While eating lunch at Wendy’s I find myself seated across the room from a group of young boys, maybe twelve. They are just at that gawky awkward stage; their bodies and voices do not match. Heads seem too large, and one is all knees. They are just loud enough to be heard, the funniest one of the bunch is just adorable and has a retainer. I am glad he is the most talkative because I get to hear him say he will try to lift some “chiggaretch” out of his Dad’s pack.
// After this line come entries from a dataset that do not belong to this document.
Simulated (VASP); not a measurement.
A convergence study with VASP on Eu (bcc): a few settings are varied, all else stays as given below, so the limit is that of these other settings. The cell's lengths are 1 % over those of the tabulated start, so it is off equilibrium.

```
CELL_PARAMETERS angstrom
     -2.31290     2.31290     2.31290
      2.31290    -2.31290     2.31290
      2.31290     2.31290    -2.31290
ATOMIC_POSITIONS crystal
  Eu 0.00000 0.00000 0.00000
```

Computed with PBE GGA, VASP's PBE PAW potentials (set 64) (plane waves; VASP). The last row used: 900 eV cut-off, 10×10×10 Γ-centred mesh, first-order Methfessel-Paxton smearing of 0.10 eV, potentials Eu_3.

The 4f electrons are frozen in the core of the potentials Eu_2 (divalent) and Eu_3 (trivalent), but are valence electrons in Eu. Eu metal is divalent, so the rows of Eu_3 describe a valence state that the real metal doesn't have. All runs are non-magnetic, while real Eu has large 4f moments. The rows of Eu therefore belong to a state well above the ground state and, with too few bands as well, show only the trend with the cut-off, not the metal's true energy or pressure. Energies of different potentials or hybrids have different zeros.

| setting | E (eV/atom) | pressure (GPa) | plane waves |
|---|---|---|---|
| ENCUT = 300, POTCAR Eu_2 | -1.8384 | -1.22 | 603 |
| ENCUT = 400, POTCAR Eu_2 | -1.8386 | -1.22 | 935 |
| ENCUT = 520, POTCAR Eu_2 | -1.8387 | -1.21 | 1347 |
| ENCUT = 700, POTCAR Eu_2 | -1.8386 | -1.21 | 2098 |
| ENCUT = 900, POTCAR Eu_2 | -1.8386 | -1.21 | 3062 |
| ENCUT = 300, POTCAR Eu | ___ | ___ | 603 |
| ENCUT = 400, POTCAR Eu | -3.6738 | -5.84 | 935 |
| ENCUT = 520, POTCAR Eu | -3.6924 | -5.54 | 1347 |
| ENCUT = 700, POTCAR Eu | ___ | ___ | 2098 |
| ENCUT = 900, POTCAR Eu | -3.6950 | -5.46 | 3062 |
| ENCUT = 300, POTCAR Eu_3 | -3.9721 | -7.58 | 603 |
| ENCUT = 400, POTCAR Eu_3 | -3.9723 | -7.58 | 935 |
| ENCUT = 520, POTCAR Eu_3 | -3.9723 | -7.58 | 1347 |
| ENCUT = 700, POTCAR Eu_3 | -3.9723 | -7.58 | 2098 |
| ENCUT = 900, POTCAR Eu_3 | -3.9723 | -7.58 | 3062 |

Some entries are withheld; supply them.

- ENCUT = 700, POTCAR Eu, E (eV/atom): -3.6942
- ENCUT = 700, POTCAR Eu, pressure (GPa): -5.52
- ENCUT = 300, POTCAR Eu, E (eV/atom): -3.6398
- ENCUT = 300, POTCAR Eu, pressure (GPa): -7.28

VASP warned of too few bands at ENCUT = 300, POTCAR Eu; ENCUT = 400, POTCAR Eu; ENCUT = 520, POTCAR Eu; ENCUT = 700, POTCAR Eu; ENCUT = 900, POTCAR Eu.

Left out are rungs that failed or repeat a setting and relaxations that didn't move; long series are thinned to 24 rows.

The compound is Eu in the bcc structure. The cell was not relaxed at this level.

I have a pang of nostalgia for an earlier time. A time when I knew a little group of very cool guys, and I wanted to hang out at their lunch table, but the other girls always wrecked it by giggling and acting like they had never seen boys before. The guys always drank red pop and ate powdered donuts and drew anarchy symbols on their pantlegs. They made mix tapes which included The Sex Pistols, The Buzzcocks and The Dead Milkmen. But also the Pogues, and how cool is that? By junior high standards they were nerds, but I was in awe of them, with their black trench coats and feathery pencil drawings of boy warriors with shopping carts. They wore Converse All-stars and always drew on the soles. They spun the most delightful bullshit. I wished myself a boy so I could walk home with them across the railroad tracks, and go back to their houses and listen to college radio and sneak smokes behind the garage, talking about dicks, bullies, acne and building super heroes. In those moments I loathed being a girl. Sprouting breasts seemed to close me off from their world. My anatomy prevented me from that simple freedom of boisterous uninhibited smut, pop culture references and improvisational silliness.

I watch these real time boys and catch them like a photograph, wishing I had a notebook so I could get it all down. Adorable Retainer says something about a teacher who is “like a boil on my ass”, only of course he pronounces it as “ash”. I lean in trying to catch more, without looking like some kind of freak. They get louder when they notice me, trying to gross me out, but instead I am enchanted. I watch them lean in close to each other, pointing out ugly patrons, laughing until they snort and cry. They talk about some kid on the bus they called Special K, the time one of them barfed someplace public. Then what was that the witty one said about the crazy eyes of Vietnam vets? They laugh with their whole bodies, contorting in their seats and moving their arms around to punctuate their sentences.

I bask in the vigor of their unmapped futures, their easy slumping. I hope they can carry this ease along with them. I hope they learn that not all girls are giggly insipid puddles, I hope their group stays tight. I wonder if they know what a treasure they have, how lucky they are to be young with everything still ahead of them. I wonder if they know how much strength they will draw from this moment.